Essex Regiment & Essex Militia History

  badge56 badge44 badgeer badgeey badgevb  

Military Law

Discipline has always been a key element in British Armed forces because disciplined men are more effective in battle than a group of disparate men.

Clearly in battle situations it is important that men obey every instruction. Men who ignore or vary the order may not only suffer the consequences themselves but they may make colleagues suffer as well.

Everyday life of the army  involves discipline in every aspect whether it is saluting officers or making the bed in the 'army way' to the extent that it is seen as part of army life.

 Military law underwrites discipline to enable it to be enforced in instances when serving soldier do not comply with army regulations.

Discipline was laid down in Kings Regulations.

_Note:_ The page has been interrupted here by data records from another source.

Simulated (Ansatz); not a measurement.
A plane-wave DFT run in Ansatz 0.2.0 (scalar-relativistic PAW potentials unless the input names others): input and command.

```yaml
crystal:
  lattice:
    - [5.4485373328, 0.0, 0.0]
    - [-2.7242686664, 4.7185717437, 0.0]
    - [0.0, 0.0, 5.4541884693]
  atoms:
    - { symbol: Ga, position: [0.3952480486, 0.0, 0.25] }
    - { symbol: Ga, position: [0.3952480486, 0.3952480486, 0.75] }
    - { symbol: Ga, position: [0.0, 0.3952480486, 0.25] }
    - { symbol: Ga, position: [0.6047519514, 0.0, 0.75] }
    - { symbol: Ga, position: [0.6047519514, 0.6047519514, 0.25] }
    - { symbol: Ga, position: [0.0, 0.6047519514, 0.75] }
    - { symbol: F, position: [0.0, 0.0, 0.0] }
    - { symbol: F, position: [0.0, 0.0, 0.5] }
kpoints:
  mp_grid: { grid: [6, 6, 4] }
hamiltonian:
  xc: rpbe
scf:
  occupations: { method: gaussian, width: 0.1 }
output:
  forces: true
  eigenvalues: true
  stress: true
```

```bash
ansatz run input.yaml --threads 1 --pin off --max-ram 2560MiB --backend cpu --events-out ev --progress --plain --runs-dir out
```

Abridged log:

For lesser offences such as failing a kit inspection a penalty would be imposed by the Company Commander which could involve extra duty, cancellation of leave or a small fine.

For more serious offences the soldier would appear before the Battalion Commanding Officer who could order harsher sentences including up to a month in the military prison.

Even more serious offences by the men were heard by a District Court Martial which was made up of three senior officers. The District Court Martial had the power to imprison for up to 2 years

Serious offences by officers and the most serious offences by the men were heard by a General Court Martial.  This body consisted of nine senior officers.

The Court Martials ran along similar lines to civil proceedings with officers acting as prosecution and defence. Witnesses were called by both sides and were subject of cross examination. A verdict of guilty or not guilty was then reached.

Although there were some not guilty verdicts most court martials found against the defendants partly because the word of an officer was valued much more highly than that of a man in the ranks and partly due to the need to maintain discipline as if one man escaped punishment for breaching the rules it was thought that others would follow the lead.

In the field serious offences were still dealt with by a Field Court Martial. This consisted of three officers and followed the same pattern as a District or General Court Martial although given the location it tended to be conducted in a speedier manner. This court was unique in that it could deal with breaches of civil law as well as military law.

Offices committed by soldiers of any rank against civil law were dealt with in the civil courts. An officer from the same battalion would normally attend the civilian court to note the verdict and often was asked by the court for an appraisal of the man.

Disciplinary findings are recorded in the Service records of all soldiers.